That is, are there positive integers greater than 1 satisfying the following equation?
${n_1}^{1/e_1}+{n_2}^{1/e_2}={n_3}^{1/e_2}$
My inspiration for this problem was the following problem:
How many integer solutions are there to the equation $\sqrt{a}+\sqrt{b}=12\sqrt{3}$?
The key to the problem would be to show that a and b must both have and odd power of 3 in their prime factorization. The outline of my proof for the above specific case is as follows:
- Note that $a,b$ cannot both be perfect squares.
- We write $a=3^{k_1}\alpha, b=3^{k_2}\beta$, where $3∤α,β$
- By considering congruences, prove that $k_1, k_2$ must be of the same parity.
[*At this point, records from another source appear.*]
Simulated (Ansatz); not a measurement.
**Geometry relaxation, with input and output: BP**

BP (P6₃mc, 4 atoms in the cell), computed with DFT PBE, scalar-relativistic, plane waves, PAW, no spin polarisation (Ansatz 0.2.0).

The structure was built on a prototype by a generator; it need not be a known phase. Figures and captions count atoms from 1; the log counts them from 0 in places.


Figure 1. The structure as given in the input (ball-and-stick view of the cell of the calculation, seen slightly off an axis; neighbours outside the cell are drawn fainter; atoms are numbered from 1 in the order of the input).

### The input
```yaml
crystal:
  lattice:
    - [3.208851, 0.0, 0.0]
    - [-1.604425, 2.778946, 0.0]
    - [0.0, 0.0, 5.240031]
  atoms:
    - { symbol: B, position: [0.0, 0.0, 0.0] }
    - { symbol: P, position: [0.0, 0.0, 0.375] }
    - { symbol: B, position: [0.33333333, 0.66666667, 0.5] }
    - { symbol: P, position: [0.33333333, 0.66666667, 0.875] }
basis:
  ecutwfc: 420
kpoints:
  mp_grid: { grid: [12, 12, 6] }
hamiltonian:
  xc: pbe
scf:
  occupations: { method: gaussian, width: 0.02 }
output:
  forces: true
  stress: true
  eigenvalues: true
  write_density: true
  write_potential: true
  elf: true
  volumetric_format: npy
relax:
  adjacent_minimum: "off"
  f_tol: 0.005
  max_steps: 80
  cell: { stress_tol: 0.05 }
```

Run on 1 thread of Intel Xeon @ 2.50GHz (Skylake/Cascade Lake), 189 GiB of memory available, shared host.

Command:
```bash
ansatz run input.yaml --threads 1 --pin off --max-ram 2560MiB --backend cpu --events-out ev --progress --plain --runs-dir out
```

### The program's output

- Considering the case where $k_1, k_2$ are both even
- $\alpha,\beta$ cannot both be perfect squares.
- By squaring both sides of the original equation, we find that $\sqrt{\alpha\beta}$ must be rational, and thus it must be an integer too.
- Expressing ${\alpha, \beta}$ as products of perfect squares and square free integers, we find that their square free components must be equal. Denote this square free component as $f$.
- $12\sqrt{3}=C\sqrt{f}$, where $C$ is an integer. Then $f=3$, which is a contradiction.
An alternative, shorter proof by a friend:
- Note that $ab$ is perfect square.
- $a=0, b=0$ each give 1 solution. Otherwise, $a,b>0$.
- Let $d=gcd(a, b)$. Since $ab$ is a perfect square, $a={x^2}d, b={y^2}d$ for some relatively prime positive integers x, y.
- ${(x+y)^2}d=432$, allowing one to calculate the number of positive integer solutions.
Will it be possible to generalize either proof to surds of higher (and not necessarily equal) orders?